You couldn't move for stories about the Royal Mail last week - and for once, they weren't all bad.
But then, it really has been quite some turnaround for the state-controlled postal group. Just a few years ago it was haemorrhaging money, the service was shambolic (not that anyone is exactly calling the current service ideal), staff morale was shot to pieces and then some bright spark decided to call it Consignia.
Chairman Allan Leighton and chief executive Adam Crozier are to be applauded. They have slashed costs, dropping such hallowed institutions as the second post, and the job cuts have been tough at around 30,000. More work needs to be done, but the rewards were there to be seen last week with profits continuing to grow, to £609m.
Mr Leighton has even worked his gift of the gab on the Government. Despite proving it can make money all by itself, the Government has agreed to lend it £900m and allow it to use a previously ring-fenced £850m to prop up the pension deficit.

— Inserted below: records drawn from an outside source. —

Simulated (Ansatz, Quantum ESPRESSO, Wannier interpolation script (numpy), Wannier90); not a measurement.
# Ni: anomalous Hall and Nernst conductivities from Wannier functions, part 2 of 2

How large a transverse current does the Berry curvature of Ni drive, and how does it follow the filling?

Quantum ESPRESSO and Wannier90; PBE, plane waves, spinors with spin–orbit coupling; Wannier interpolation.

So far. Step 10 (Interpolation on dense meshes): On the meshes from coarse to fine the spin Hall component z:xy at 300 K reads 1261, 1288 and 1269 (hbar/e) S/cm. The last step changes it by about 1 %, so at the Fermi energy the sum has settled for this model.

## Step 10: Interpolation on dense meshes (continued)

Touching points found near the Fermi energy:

Yet not everything is rosy at the Royal Mail, and one of the biggest problems is the growing unrest of the union - never a good thing in such a people-intensive industry. The Communication Workers Union today ups its fight against Mr Leighton's plan to offer shares to staff, calling it a "charade" and pointing out that the 80,000 expressions of interest Mr Leighton received represents just 37 per cent of the workforce.
The union believes the share scheme is the first step to privatisation. I doubt that: neither Mr Leighton nor the Government want to be remembered for selling out the Royal Mail.
But the union's back is up, and the two sides are already locked in a row over pay. The Royal Mail really does not need this right now - because it is not just sorting offices and postmen, it's also the Post Office and this is still an utter mess. It loses money hand over fist, largely because of the 8,500 rural post offices that boast just a handful of customers a week - if they're lucky. Here, there can be no ambiguity over what Mr Leighton would surely love to do: close them down.
But for the Government, this is a tough call. It has already backtracked on a pledge to hold a public consultation over the future funding of rural post offices, and insiders tell me it's simply because it can't decide what exactly it's consulting on. Hardly decisive government at its best.
The fact is, the Royal Mail needs the union onside, for the only government decision that makes commercial sense will, sadly, involve the closure of rural post offices and the loss of jobs.
The Government is propping up the rural estate with cash, but this is not a long-term solution. The Royal Mail has trialled a variety of different formats, such as post offices in pubs, and more services are now processed electronically, such as payment of benefits. So now it is time for the Government to act. The Royal Mail knows rural post offices need closing, the Government surely must do too, so perhaps it is time to stop dithering and deliver some bad news.
The grind goes on
A forum of business experts, including representatives from the TUC and Chartered Institute of Personnel Development, last week argued that the nine-to-five "grind" - their word - will be replaced by a "24-hour office". Hmm, nice idea, the premise being that no one, in these technologically advanced days, need be tied to the office. They should be free to work when and where they like. Really? Business, sadly, does not work like that, and with the best will in the world - and indeed technology - it remains a mere pipe dream for most.